People watching
While sitting in the Las Vegas airport attempting not to gamble and fill up on over-priced and over-caloric iced coffee beverages, I took notes on the interesting travelers sitting around me. I love to people watch and make up stories about their lives and hypothesize about the whys of their actions. These strangers, so close to talk to, yet only observed.
Here are their stories, at least my version.
The mother is sitting at the end of a row. She looks prematurely weary and frazzled. In her lap, she holds her pink yarn and needles, squinting and pushing her overgrown bangs behind her ear as she works. An elderly woman sitting in front of her asks her what she’s making and the mother makes polite conversation back and replies that it’s a blanket. Several times as she’s chatting with the elderly woman, she has to stop her knitting to glare and point at the seat where her two obviously bored young sons are supposed to be sitting while waiting for their plane to take off. The boys father is sitting on the opposite side of the them, but is deep in conversation on his cell phone while silently cursing the lack of Wi-fi. Occasionally he offers a terse “shh” to the boys.
I wonder if the mother of the boys is as irritated as I am that her husband is paying no attention to the boys and completely unable to let go of work now that they’re finally on vacation. I especially wonder why she’s knitting a pink blanket.
The elderly woman reminds me of a spy. She is wearing very mod white plastic sunglasses and is oddly proficient with her cell phone. After taking her seat four down from my own, she makes her first call, speaking in a thick accent. All I hear her say is, “I can’t talk long, but…”
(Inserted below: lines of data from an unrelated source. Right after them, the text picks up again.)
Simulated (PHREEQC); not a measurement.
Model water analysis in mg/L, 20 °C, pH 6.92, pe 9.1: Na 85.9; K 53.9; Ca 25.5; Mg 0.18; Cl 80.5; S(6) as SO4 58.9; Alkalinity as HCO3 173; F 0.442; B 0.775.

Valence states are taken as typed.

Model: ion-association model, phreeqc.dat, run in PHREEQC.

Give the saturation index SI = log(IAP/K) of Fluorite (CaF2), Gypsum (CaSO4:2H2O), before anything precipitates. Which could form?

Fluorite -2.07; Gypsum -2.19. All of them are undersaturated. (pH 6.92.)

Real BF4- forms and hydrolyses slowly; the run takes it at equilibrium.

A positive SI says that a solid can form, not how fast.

It was an odd couple walking swiftly out of the food court area. She, tall and statuesque, dressed in obviously expensive clothes reminded me of a model. Her hair was perfectly colored and styled, along with her nails. Along side her walked her husband. Perched atop two bird legs, his large round belly rested. He was short and bald, yet strutted like a cowboy, proud.
Speaking of cowboys, why were there so many men wearing cowboy hats in the Las Vegas airport. Were they all traveling to a cowboy convention? A rodeo? A renowned large belt-buckle maker? A Wrangler’s jeans museum?
Across the aisle and with their backs to me, sat two menopausal women fanning themselves with copies of their itineraries. They were chatting back and forth about this year’s cherry harvest. Each one had a better story as to what farmers’ market they’d gotten their prized purchases. One woman told the other she needn’t worry about going in the heat to the year’s remaining farmers’ markets because Carla’s husband was the produce manager at Kroger. He could “hook her up.”
The preteen girl desperately tried to look cool and disappear all at the same time. Her pimply face was covered in shine, and when she smiled, you could only see a mouthful of braces.
The other preteen girl had a blue mohawk and skeleton appliques on her jean jacket with it’s arms purposely cut off and frayed.
In front of me, two Asian women and a man sat facing me. Each woman was dressed oddly. One had white crocheted biker gloves, black panty hose, pristine white tennis shoes, a wide brimmed plastic visor, and a sequined (silver) Calvin Klein shirt. The man had wiry salt-and-pepper hair and he wore wrinkled khaki pants and a blue oxford shirt with it’s sleeves rolled up to his elbows. They sat and ate their lunches, bite by bite, in silence.